Molecular Simulation of Fluids:The SAFT Coarse Graining Technique
Updated: Dec 2, 2020
Join Professor Erich A. Müller in this presentation of the SAFT force field for molecular simulation of fluids.
In this approach, a molecular-based equation of state is used to obtain coarse-grained intermolecular potentials that can then be employed in molecular simulation over a wide range of thermodynamic conditions. The macroscopic experimental data for the vapor−liquid equilibria (saturated liquid density and vapor pressure) of a given system are represented with the equation of state and used to estimate effective intermolecular parameters. This methodology allows for a reliable representation of the fluid-phase equilibria (for which the model was parametrized), as well as an accurate prediction of other properties such as the interfacial tension and transport properties of complex fluids, polymers, asphaltenes and mixtures. Through examples, it is shown how the description of the fluid-phase behavior and the prediction of the other thermophysical properties obtained by molecular simulation using our SAFT Mie force fields are found to be of comparable quality (and sometimes superior) to that obtained using the more sophisticated all-atom (AA) and united-atom (UA) models commonly employed in the field.

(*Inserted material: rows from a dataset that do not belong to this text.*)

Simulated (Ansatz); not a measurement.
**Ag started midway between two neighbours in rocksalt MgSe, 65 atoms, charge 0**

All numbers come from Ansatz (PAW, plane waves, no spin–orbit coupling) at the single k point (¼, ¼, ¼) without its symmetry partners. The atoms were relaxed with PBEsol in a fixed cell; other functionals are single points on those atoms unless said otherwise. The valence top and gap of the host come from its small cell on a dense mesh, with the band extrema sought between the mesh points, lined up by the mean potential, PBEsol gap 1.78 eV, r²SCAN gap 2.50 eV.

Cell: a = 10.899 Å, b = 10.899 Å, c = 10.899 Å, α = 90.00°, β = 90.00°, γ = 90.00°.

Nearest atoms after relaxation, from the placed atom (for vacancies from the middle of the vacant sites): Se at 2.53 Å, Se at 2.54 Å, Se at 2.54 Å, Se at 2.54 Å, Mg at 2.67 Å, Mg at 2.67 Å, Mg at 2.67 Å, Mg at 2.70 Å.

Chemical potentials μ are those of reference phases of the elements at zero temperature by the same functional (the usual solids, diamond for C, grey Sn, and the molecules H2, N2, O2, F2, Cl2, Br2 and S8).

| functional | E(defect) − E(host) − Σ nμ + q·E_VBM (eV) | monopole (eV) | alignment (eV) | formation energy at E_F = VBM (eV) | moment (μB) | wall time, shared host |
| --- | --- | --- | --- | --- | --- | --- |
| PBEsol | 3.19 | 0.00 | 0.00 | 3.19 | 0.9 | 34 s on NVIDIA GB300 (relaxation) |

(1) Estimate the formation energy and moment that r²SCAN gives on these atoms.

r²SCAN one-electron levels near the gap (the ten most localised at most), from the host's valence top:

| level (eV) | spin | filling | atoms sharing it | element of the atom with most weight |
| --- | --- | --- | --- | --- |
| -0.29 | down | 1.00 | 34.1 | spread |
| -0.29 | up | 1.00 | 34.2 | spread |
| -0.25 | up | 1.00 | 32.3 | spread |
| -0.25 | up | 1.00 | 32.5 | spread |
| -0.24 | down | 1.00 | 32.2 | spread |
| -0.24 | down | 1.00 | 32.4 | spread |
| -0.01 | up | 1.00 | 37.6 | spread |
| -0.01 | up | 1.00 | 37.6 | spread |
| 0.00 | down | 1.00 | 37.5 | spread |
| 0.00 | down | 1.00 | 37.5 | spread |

Tuesday December 1st: 10:00 am PDT / 12:00 am EDT USA 6:00 pm UK 7:00 pm Europe CET 11:30 pm India (IST) *Registrations will also include a link to the recording and slides after the live session ends.
Presenter: Professor Erich Müller
Erich A. Müller has over 30 years of accumulated experience in the molecular description
of complex fluids and interfaces with particular application to bridging gaps between detailed molecular studies and industrial applications.
He is a Professor in Thermodynamics at the department of Chemical Engineering at Imperial College London, a Fellow of the Royal Society of Chemistry and an Adjunct Professor at North Carolina State University. His research interests are in the molecular simulation of complex fluid thermodynamics (liquid crystals, asphaltenes, polymers), adsorption on nanoporous materials (gases on activated carbons and nanotubes, shale oils), interfacial phenomena (vapor-liquid equilibria and surface tensions).